By Lloyd A. Rosenberg, AIA, President & CEO of DMR Architects
In anticipation of our 30th Anniversary, I was asked often about how we built the firm that DMR is today. But as I reflect on this answer, I find that the key to our longevity is just as much in the answers to “what?” and most importantly, “who?”
We opened in 1991 with four employees who had a vision to push boundaries with technology, innovative design and attentiveness to our client’s operational opportunities and objectives.
It was a vision that began more than 30 years prior at the College of Architecture at the University of Oklahoma, which I attended during its golden era, studying under famous architects including Lloyd Wright, son of Frank Lloyd Wright, Bruce Goff, Herb Greene and Paolo Soleri. The program shaped not only a design sensibility in me, but the grueling 5-year program instilled in me a high energy for the work.
My career prior to founding DMR provided a wide variety of experiences and projects that were excellent preparation for creating and running the practice we have today. I built an entire city in Nigeria, where I would spend three months at a time and once even hid out in a safe house during a coup. I also designed a $100 million luxury apartment complex that received attention as the units were rentals, an uncommon concept at the time.
Eventually, the nature of the projects I worked on grew to focus largely on the educational sector. Appropriately, when I founded DMR, we set out to provide professional services primarily to school districts and we landed our first major project, a new elementary school in Brewster, NY.
At that time, we never could have mapped out a plan for creating and sustaining the broad set of practice areas and disciplines that now comprise DMR. But from the first day I knew that we would achieve one of the most elusive aspects of architecture: a durable enterprise.
I envisioned a firm ingrained in the fabric of New Jersey’s real estate industry and most importantly, a place where talented people do great work. This meant building a company that could withstand economic cycles, keep pace with emerging technologies and practices and one that was constantly cultivating and empowering new talent. Diversification was critical to this goal.
Of course, the trust that our clients have put in us to construct some of the region’s most meaningful and essential projects over the years has also facilitated our execution of this vision. But, ultimately creating the base from which we grew was not just about timing; it was about intention.
Clients tend to emerge within cycles and reacting to market evolution was particularly essential to achieving stability in our practice. Identifying solutions for our client’s needs is the very basis of our mission – a commitment that calls on our passion to overcome challenges.
For us, diversification was a reflexive opportunity: because we had a practice that was cross pollinated, we saw solutions that more narrowly organized firms could never see. Because we had diverse clients, our people always had new and exciting challenges.
Every business has its own culture and value system and at DMR our focus is on guiding the firm based on a core belief that creating a rewarding environment for employees is one of the most important objectives of the firm. In service businesses, our staff is the most prized asset and we are devoted to nurturing our people so that they strive to reach their potential within our walls.

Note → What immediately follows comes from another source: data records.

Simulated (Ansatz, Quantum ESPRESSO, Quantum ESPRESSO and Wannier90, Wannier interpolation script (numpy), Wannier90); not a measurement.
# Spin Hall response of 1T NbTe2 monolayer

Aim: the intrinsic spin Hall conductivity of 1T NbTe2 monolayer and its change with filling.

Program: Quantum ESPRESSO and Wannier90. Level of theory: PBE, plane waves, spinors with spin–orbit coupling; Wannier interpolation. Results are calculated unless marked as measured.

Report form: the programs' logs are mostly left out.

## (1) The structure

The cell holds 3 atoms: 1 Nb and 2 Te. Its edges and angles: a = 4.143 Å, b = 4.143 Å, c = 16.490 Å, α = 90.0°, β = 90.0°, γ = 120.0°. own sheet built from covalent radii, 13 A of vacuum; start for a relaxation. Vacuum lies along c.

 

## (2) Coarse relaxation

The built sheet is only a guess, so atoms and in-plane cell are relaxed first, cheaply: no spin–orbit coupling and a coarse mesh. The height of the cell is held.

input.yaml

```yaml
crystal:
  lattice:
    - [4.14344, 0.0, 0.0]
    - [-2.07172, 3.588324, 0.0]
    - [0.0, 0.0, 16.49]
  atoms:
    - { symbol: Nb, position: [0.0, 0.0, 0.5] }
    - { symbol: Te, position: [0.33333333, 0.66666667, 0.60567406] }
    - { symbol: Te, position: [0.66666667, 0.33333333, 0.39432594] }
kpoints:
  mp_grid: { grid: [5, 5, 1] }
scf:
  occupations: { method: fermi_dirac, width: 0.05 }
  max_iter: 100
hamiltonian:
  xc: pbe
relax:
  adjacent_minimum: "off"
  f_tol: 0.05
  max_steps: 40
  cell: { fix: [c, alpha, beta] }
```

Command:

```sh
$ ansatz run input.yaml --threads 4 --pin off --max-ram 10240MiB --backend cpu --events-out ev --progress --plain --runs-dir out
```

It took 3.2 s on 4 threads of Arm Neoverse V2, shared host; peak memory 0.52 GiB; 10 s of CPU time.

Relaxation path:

DMR is a place that celebrates not only big things like our 30th anniversary but also, holidays, professional achievements and personal milestones. We have fun together with ugly sweater and pumpkin carving contests, cruises around the Meadowlands and nights at the nearby racetrack.
When I reflect on the most important stats of DMR, it’s not project metrics that I am most proud of; it’s that our staff tenure averages over 10 years and that I have had the privilege to grow this firm along with a team of professionals just as invested in our success as I was, which includes many who have been here for upwards of 20 of DMR’s 30 years.
Of course, reflecting on our people also means preparing for the next 30 years of DMR. A threshold moment of the firm came in 2016, when for the first time, DMR named five partners. While I am as engaged and driven as at any other time in my career, I also recognize that a new generation is emerging here.
At our scale, we can provide opportunities for advancement for everyone who has the ambition and the energy to make things happen. The most gratifying aspect of this is that our management meetings focus on sustaining DMR by extending and enhancing the culture that brought us here.
Project Gallery
Meadowlands Rail Station: When we were commissioned to design the train station that would bring rail service to the Meadowlands for the first time, we had not designed a station before. Yet through our design philosophy fueled by a commitment to overcoming challenges through ingenuity and creativity, we created a facility that was praised by transit professionals, validating our mission that we could overcome any challenge our clients might present us with.
Blue Foundry Bank Corporate Headquarters, Parsippany: Blue Foundry Bank retained DMR not just to design each of their branches and a new headquarters, but to consider them pillars to express their corporate culture. Blue Foundry was committed to creating places that heighten engagement at all levels, using design to stimulate the business environment as a form of brand ambassador. Being awarded this work – and empowered to fulfill the vision of a progressive executive team during its launch as a public company – was extremely satisfying. This is what we worked 30 years to become: a place where design is a reflection of the mission of our clients as well as a functional and aesthetically stimulating environment.
Montgomery Municipal Center: Public buildings, including municipal buildings and public safety facilities, have been staple practice areas for DMR since its inception, but we know that these buildings are community pillars, reflecting the important work that happens within them and needing appropriately to fit into the community. In Montgomery, this meant our designers reflected on input from more than 200 residents who participated in the planning meetings to create a stunning municipal facility that honored the town’s rich history.
River Park Town Center, Hanover: One of our points of pride is that we can provide complementary services in-house, offering our clients unmatched expertise under one roof. In Hanover, the mix of planning insight and design reached new heights as we invented a new downtown center for a widespread suburb. With hotels, apartment buildings, retail centers, entertainment, restaurants and inspired public spaces, River Park Town Center is a capstone of insight that draws across our expansive history and our diverse practice offerings.
City of Hackensack Revitalization and Redevelopment Services: Perhaps the best-known New Jersey redevelopment of the 21st century, Hackensack as a planning project had its roots in an economic problem: how do we create the revenues needed to update aging infrastructure and to revitalize businesses whose relevance was lost when city centers were replaced by regional malls in the 1960s and 1970s? The answer turned out to be a mix of fiscal engineering and lifestyle evolution. Today that means more than 4,500 new residences and hundreds of millions of dollars in new ratables were brought to the City that now finds itself compared to the greatest recovery stories in New Jersey’s history.
Frank J. Gargiulo Campus, Hudson County Schools of Technology: Being awarded our largest project to date just as we celebrated 25 years in business was a thrill. The 350,000 sq. ft. project was a massive effort and is one of the most sophisticated, complex learning environments in the country. Yet we never wavered from the commitment we made in 1991 to provide important architectural services to the educational sector, no matter the size. That same year, we still brought on more than 25 pre-K-12 projects valued at less than $1 million, providing critical services to school districts.